You believe that writing isn’t just about output—it’s about thinking. To you, handing the creative process over to an algorithm feels like a betrayal of your craft. You worry about copyright, about the environment, or simply that we are flooding the world with ‘slop.’
You aren’t being difficult; you are being principled. If you refuse to use AI because it feels like ‘selling out,’ you fit the profile we call The Values Advocate.
Summary: The Values Advocate resists based on Moral or Professional Identity. Their skepticism isn’t about whether the tool works; it’s about whether using it aligns with their standards. They often act as the “conscience” of the team.
Behavioral Tendencies:
- The “Soul” Argument: They dismiss AI outputs as “robotic,” “soulless,” or “generic,” refusing to edit them because “it’s harder to fix bad AI writing than to write from scratch.”
- Ethical Gatekeeping: They raise valid concerns about data privacy, copyright, or bias as reasons to block adoption entirely.
- Process Protection: They insist on manual workflows (e.g., brainstorming on a whiteboard) to protect the “integrity” of the creative process.

If this sounds like you, here are simple ways to get unstuck:
Your thought process: You value the struggle of creation. You believe that shortcuts erode skill.
- The “Camera” Analogy: A camera didn’t kill painting; it freed artists to do abstract work. Treat AI as a lens. It captures the scene (the data/draft), but you provide the focus and the framing.
- Automate the Drudgery, Protect the Art: Use AI for the tasks that kill your soul (scheduling, summarizing, formatting) so you have more energy for the tasks that feed your soul (strategy, creative writing).
- Be the Curator: In a world of infinite AI content, the human with the best “taste” wins. Your high standards make you the best person to use AI, because you won’t let the mediocre stuff slide.
As a Manager / Team Lead, here’s how you can help:
- Respect the Boundary: Do not force this person to use AI for their “core craft” (e.g., don’t ask your lead writer to generate blog posts). Ask them to use it for peripheral tasks (research, outlines).
- The “Human-in-the-Loop” Guarantee: Explicitly agree that no AI work goes to a client without their “Human Stamp of Approval”. This protects their sense of professional duty.
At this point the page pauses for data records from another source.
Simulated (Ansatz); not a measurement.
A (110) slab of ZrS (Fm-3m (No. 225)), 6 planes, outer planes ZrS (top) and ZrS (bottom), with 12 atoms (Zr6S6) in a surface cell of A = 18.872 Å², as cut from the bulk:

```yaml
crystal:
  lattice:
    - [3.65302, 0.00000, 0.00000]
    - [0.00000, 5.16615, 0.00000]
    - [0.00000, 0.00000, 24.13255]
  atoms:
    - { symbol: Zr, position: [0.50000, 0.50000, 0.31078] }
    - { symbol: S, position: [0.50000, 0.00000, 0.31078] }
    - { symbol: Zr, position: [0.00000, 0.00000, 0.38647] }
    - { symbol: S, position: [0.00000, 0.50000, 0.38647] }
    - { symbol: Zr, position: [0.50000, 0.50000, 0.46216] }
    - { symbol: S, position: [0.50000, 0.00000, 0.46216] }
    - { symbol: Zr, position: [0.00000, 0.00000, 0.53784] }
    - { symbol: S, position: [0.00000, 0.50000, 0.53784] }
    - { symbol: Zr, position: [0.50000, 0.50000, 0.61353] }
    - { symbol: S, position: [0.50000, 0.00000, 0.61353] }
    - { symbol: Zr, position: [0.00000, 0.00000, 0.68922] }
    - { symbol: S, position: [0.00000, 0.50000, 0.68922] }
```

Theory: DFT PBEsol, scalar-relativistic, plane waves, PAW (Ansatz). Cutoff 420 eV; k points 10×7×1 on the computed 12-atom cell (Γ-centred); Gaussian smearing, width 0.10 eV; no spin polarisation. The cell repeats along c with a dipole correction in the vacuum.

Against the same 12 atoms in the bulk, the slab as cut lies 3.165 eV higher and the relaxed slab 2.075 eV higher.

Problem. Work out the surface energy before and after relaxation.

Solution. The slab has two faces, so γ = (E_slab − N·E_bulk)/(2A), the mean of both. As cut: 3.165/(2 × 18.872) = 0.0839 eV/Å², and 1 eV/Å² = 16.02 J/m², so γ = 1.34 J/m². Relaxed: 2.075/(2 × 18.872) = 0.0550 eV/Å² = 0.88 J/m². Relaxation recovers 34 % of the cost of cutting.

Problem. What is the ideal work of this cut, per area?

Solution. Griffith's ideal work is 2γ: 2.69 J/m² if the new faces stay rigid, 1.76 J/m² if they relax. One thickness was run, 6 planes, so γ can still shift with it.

- Values Alignment: If they worry about ethics, give them the job of “AI Ethics Lead.” Have them audit the tools to ensure data safety. Turn their resistance into a governance role.
How organizations can remove the “Values Barrier”:
- Transparent Labeling: Adopt a “Nutrition Label” policy for content (e.g., “AI Assisted / Human Verified”). This satisfies the Advocate’s need for honesty.
- Define “The Red Line”: Publish a clear list of what is sacred (human-only) vs. what is commodity (AI-allowed). For example: “We use AI for internal memos; we never use AI for client apologies.”
- Focus on Augmentation, Not Automation: Change the narrative from “doing more with less” to “doing better work.” The Values Advocate will only adopt AI if they believe it raises the quality ceiling, not just the floor.